Thursday, June 3, 2010

W.S. Merwin, pt I: "By the Avenue"




By the Avenue

published in
The Shadow of Sirius, Port Townsend, Washington: Copper Canyon Press, 2008, 8.

Through the Trees and across the river
with its surface the color of steel
on a rainy morning late in spring
the splintered skyline of the city
glitters in a silence we all know

but cannot touch or reach with words
and I am the only one who can
remember now over there among

the young leaves brighter than the daylight
another light through the tall windows

a sunbeam sloping like a staircase

and from beyond it my father's voice
telling about a mote in an eye
that was like a mote in a sunbeam


Thus began my search to find the site where the author Merwin looked at the Hudson River when he was young. I, too, grew up with the mighty Hudson, but on the Manhattan side. It is embedded in me as a the first wonder and the orientation for my life.
Looking further, I found in Summer Doorways, Emeryville, CA: Shoemaker & Hoard, 2005, 17, 24, 27-28, the Young Merwin recounting his youth in Union City, New Jersey. There his father, a Presbyterian minister, "had . . . accepted a 'call' to a big church in Union City . . . on top of the Palisades overlooking Hoboken and the river, with the Manhattan skyline as its backdrop. We lived there until the year I was nine." I remembered the glimpse of the Hudson River that we had from the bottom of 4th Street in Union City, looking across Palisade AVenue, past my father's church, and the time or two when my father had allowed me to accompany him to shis small, crammed, musty,,dusty study at the top of the steep, narrow, boxed-in spiral stairs out of the vestry in the back of the church. One window looked out over Hoboken and the harbor and the river, with the ferries coming and going, the freighters and the liners catching the west light, and beyond the jagged, gray glittering skyline of New York, looming in its silent distance, its own dimension." Merwin's father permitted his son to accompany him as long as he remained quiet while the pastor wrote his sermons. Promising that he would be able to be silent when his father worked, the boy "watched the river utterly rapt in the vast scene out in front of me . . . Whole trains were crossing the river on railroad ferries, all shades of orange in the sunlight. White puffs of steam climbed out of the unseen whistles and horns, the distant sounds arriving faint and faded, a long breath afterward. I was seeing something that I could not reach and that would not go away."
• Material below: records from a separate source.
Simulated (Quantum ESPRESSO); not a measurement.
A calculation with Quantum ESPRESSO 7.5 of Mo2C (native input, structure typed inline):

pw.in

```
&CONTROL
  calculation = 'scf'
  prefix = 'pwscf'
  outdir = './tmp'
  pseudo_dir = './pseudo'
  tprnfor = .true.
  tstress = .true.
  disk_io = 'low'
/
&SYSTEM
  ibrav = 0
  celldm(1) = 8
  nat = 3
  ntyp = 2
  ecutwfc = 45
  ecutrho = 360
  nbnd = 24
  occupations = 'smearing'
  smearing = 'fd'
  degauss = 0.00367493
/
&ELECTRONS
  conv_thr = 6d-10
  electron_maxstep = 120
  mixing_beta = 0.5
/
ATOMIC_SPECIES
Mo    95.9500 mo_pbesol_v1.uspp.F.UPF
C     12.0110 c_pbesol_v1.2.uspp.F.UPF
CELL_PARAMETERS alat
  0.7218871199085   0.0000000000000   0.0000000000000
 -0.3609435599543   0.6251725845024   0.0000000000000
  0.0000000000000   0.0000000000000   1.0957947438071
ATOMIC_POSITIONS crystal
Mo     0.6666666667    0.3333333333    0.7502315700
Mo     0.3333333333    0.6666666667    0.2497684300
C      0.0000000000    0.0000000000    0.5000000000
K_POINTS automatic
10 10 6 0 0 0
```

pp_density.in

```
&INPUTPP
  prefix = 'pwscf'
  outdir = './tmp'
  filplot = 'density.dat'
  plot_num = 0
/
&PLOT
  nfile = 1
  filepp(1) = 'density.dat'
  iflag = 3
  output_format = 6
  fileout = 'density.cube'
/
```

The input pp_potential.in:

The shades of orange Merwin mentions I witnessed as well, but my vantage point was farther north. It was in the late afternoon that the glorious gold and purple and red appeared in the sky over The Palisades. Never have I forgotten that paradise; perhaps it can be regained, but even farther north on the river, at some distance from the city, the Manhattan of my childhood and youth. Then life will have come full circle. Now Manhattan has lost its ferries, its tugboats, its grittiness, its very life. It is now the enclave of the wealthy and the Hudson is for leisure not for labor.

Having discovered the poetry and prose of W. S, Merwin--where was I before; why do I not remember his contributions to The Nation, his stint as poetry editor; why did I not grasp his greatness, and I do not use this word lightly. Perhaps I was too engaged in teaching, research, family, great upheavals, at least for me, to notice. Now I understand or try to at least. Touched to the heart by Merwin's incomparable "truth speaking," as I call it in lieu of "authenticity" or the words of literati--aether that cannot be collected in the hand, I am stung in the heart as St Theresa was; an analogous sensation, with the visual and the verbal coalescing in perfect harmony to express the humble but greatest truths of life's experiences. I can only thank Garrison Keillor for Youth and setting me on my journey.